Artificial Intelligence is a game-changing technology. It will have more impact on our lives and on business than the Internet did in the 1990s or mobile phones did in the 2010s. We are in the early stages of this revolution, which means we are all learning. Hopefully these tips can help demystify the hype and help prepare your business and your brand for an AI future.

The best AI is being done on free software. There are a thousand companies selling AI solutions, with thousands more coming. When navigating those waters, it is helpful to know that no one has a monopoly on AI. You can run world-class AI algorithms for free, as long as you have the right personnel and training. Kaggle is a data science competition website, which is essentially the major leagues for analysts. There are real data and real stakes, and those competitions are always won using R or Python, both of which you could download for free.

This is great news. If Google, Amazon or Microsoft had a monopoly on AI, innovation would be much slower and expensive. As marketers, it is empowering to know that you can apply world-class AI for your brand, as long as you have the personnel who can tap into it.

Sometimes, AI isn’t as good as college-level statistics. The increased hype around AI has led companies to try to use it in every situation. What no one will tell you is that standard methods such as regression modeling are often within a few percentage points of performance of a machine learning algorithm. Sometimes simple regression even wins. Of course, it depends on the situation. A regression model would never beat AI in image recognition, for example. It also is important to know if those few percentage points between machine learning and regression matter or not. If a percentage point means millions in revenue, or an increased risk to employee safety, maybe it’s worth the extra trouble and processing time to do machine learning.

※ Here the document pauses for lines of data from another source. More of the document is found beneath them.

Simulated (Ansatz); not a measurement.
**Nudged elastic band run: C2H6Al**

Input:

You probably don’t need deep learning today, and maybe never. Deep learning is another buzzword with a lot of momentum. It is an incredibly important technology that will lead to some of the most significant AI innovations, such as self-driving cars and voice recognition. However, most business cases today don’t deal with images or audio. For most, just trying to make an accurate forecast of next quarter’s sales or predicting a customer’s next likely product, deep learning isn’t necessary. Other machine learning techniques not only take less time, they are also more accurate on an average business data set.

The biggest barriers to AI are people, not technology. AI absolutely has the potential to transform companies and entire industries.  It can make your marketing and brand experience much more relevant and highly personal for your consumers.  But the race to an AI future in each industry will not be won by the company that can buy the biggest servers. Rather, the winners will be companies that have the most buy-in at the executive level.

Are you willing to reorganize your entire company around AI? How many degrees of separation are there between your CEO and your head of data sciences? When your AI forecasts a change in the market, do you trust it enough to change your prices and inventory? These are the types of people-related hurdles that will determine if companies and brands are truly ready for an AI revolution.

1 comment about "What You Need To Know About AI, But No One Will Tell You".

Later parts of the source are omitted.